Essay from Christopher Bernard

Christopher Bernard invites people to sign on to this letter in the comments.

An Open Letter to President Biden

Dear Mr. President:

Surely you would agree that defending a "rules-based order" when, and only when, it decides in your favor is not acceptable; in fact, it violates the very principle of such an order. 

Why, indeed, are we attempting, through legal actions almost too numerous to count, to hold Donald Trump accountable for his attempt to overturn the 2020 election? When a ruling, whether from a judge in court or the voters in an election, goes against you, it is neither morally nor legally acceptable to attack the system that led to that ruling in a fit of pique.

Yet that is precisely what your administration seems intent on doing. The scurrilous response by Secretary of State Blinken to “work with Congress to penalize” the ICC if it merely considers issuing warrants for the arrest of members of Israel's leadership - and your own petulant response (which, ironically, sounds curiously similar to the response by Trump when legal institutions act against him) - are, both of them, indefensible. The hypocrisy of American foreign policy, one of the few dependable truths of world history over the last two and a half centuries, has rarely been quite so blatant.

Israel has been murdering and denying the basic human rights of Palestinians in violation of international law and the U.N. for, not months or years, but generations. Israel has fooled much of the world, and decades of American presidents, into thinking it is the innocent victim when it has been the perpetrator of some of the most heinous offenses of modern times, not least the mass murder of civilians in Gaza since October of last year, and including policies of mass destruction, ethnic cleansing, collective punishment, and the killing of civilians going back at least to the Six-Day War of 1967, itself a crime under international law as it was provoked by Israel, who claimed it was a pre-emptive strike against an impending invasion by its Arab neighbors: a falsehood long disproven by the historical record. 

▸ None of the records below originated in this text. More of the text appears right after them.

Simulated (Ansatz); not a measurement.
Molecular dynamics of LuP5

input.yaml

You weep for those killed, horrendously, on October 7. But you have said nothing about the thousands and the tens of thousands who have been massacred by Israeli forces, whose homes have been wiped out, whose land has been stolen, whose families have been slaughtered, whose lives have been destroyed as deliberate Israeli policy since 1948 and before. 

We in the United States are guilty of complicity in war crimes, collective punishment, ethnic cleansing, and genocide. And that includes, above all, American political leaders.

You can influence long overdue changes in both the policy and actions of the Israeli government toward the Palestinians if you so choose. You can begin by sending Israel no more offensive arms. The Israel Defense Force has clearly, consistently, and defiantly broken American law in its use of our weaponry – weaponry paid for by American taxpayers. As president, you have the power, indeed the moral and legal obligation to do this.  

If you do not reverse your policy of indiscriminate support for Israel, and that means if you do not stop supplying Israel with arms during the current genocidal war against the Palestinians of Gaza – and furthermore, if you do not hold Israel to account for its generations-long apartheid against the people of Palestine – I, and many like me, will find it difficult, if not impossible, to support you for president, despite the truly frightening alternative. 

Often I have had to choose between two evils when voting for an American president, but never to the extent that I am being asked to in this election – and I am haunted by memories of 1968, when the electorate faced a similar moral dilemma during a presidential race, with tragic consequences. Choosing between an insurrectionist and an enabler of crimes against humanity I find profoundly repugnant, on moral grounds. I may find it impossible to make such a choice, or I will vote for a candidate who may have no chance of winning but whose positions do not make me feel I will have blood on my hands if I choose him or her.

I sense there are many like me among the electorate, both Democrats and independents, even among Republicans. If Trump wins in November, his victory, which could well be a catastrophe, may be because you made it morally impossible for conscientious voters to choose the only viable political alternative.